The rise of the smartphone during the 2010s shifted childhood away from play-based experiences, where kids interacted face-to-face, to a phone-based lifestyle that largely lives online, says Zach Rausch, a research scientist at New York University and co-author of The Anxious Generation: How the Great Rewiring of Childhood is Causing an Epidemic of Mental Illness.
This phone centrality has devastated kids' capacity to learn and flourish, Rausch points out. In 2009, about 50% of American high schoolers used social media daily, and that number rose to 75% in 2012. Conversely, a 2022 Pew Research report found that nearly half of teens were online almost constantly.
“They're spending seven to nine hours on average per day, on screens, for entertainment, and just about five hours per day on social media platforms,” Rausch says.
All that screen time means kids aren’t doing one of the most important activities for health: interacting in person.

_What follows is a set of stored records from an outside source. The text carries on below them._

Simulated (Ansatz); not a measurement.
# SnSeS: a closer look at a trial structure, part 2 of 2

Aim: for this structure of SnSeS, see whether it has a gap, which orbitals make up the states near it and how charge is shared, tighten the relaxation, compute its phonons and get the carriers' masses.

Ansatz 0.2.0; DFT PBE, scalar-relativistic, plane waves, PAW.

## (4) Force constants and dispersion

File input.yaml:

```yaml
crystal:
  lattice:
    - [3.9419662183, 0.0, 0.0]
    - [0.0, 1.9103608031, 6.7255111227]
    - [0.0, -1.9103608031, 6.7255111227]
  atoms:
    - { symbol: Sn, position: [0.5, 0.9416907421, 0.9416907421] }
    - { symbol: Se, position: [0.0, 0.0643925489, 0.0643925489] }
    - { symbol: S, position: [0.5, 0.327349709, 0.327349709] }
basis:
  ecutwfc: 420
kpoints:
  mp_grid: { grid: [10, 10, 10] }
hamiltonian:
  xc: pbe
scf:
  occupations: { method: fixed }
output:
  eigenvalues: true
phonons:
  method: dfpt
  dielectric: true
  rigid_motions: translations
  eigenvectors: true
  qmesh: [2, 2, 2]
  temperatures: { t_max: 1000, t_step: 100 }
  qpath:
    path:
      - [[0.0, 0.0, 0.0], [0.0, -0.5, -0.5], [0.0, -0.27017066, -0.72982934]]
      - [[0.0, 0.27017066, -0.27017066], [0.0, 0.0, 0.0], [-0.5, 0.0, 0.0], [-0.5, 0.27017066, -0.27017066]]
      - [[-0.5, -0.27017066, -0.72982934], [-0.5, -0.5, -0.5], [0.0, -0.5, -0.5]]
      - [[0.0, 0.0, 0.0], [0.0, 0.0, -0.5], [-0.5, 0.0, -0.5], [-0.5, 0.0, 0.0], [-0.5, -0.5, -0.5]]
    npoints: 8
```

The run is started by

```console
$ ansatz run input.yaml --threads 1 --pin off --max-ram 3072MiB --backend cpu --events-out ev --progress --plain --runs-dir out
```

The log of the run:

“Time with family, time doing almost absolutely everything, is being pushed out because these platforms are specifically designed to maximize engagement. They're designed to keep users hooked to their phone throughout the day. And so we're constantly being pulled away from the real world, where we develop skills.”
Raush emphasizes that it’s important to remember what it’s like to be a teenager — that means trying to fit in with friend groups and undergoing physical and emotional changes.
“It's a very insecure time, and our brains are not fully developed, and we're super sensitive to social cues. So what happens when social media changes from before 2010 — it's typically more about social networking … you can post pictures of cats or whatever (with your friends), you're on a laptop. Now, you have new kinds of platforms, where you have a front-facing camera on your phone, you are platforming yourself to an audience to be judged, so likes and retweets. And now you can compare your numbers to your friends’ numbers. And it's not just with your friends, it's now with the whole world. This is what's changed. It’s that we’re all now standing on a stage, 24/7, being judged by the world.”
While online spaces can provide a much-needed community for marginalized groups, Rausch says apps like Instagram and TikTok were not created with those ideals in mind: “They are not designed for the wellbeing of really anyone, and especially not kids who are already struggling. So TikTok, for example, is not designed to foster human connection. It's designed to keep you hooked, to watch very short videos of people over and over again.”
So what can help kids and parents? Rausch offers four recommendations: no smartphones until age 14, no social media until age 16, a push for phone-free schools, and a return to play-based lifestyles for kids.
The fourth recommendation might be difficult to achieve, but he points out, “At the same time that kids were moving on to this immersive virtual world, we were clamping down on kids' abilities to be out and playing unsupervised out in the real world.”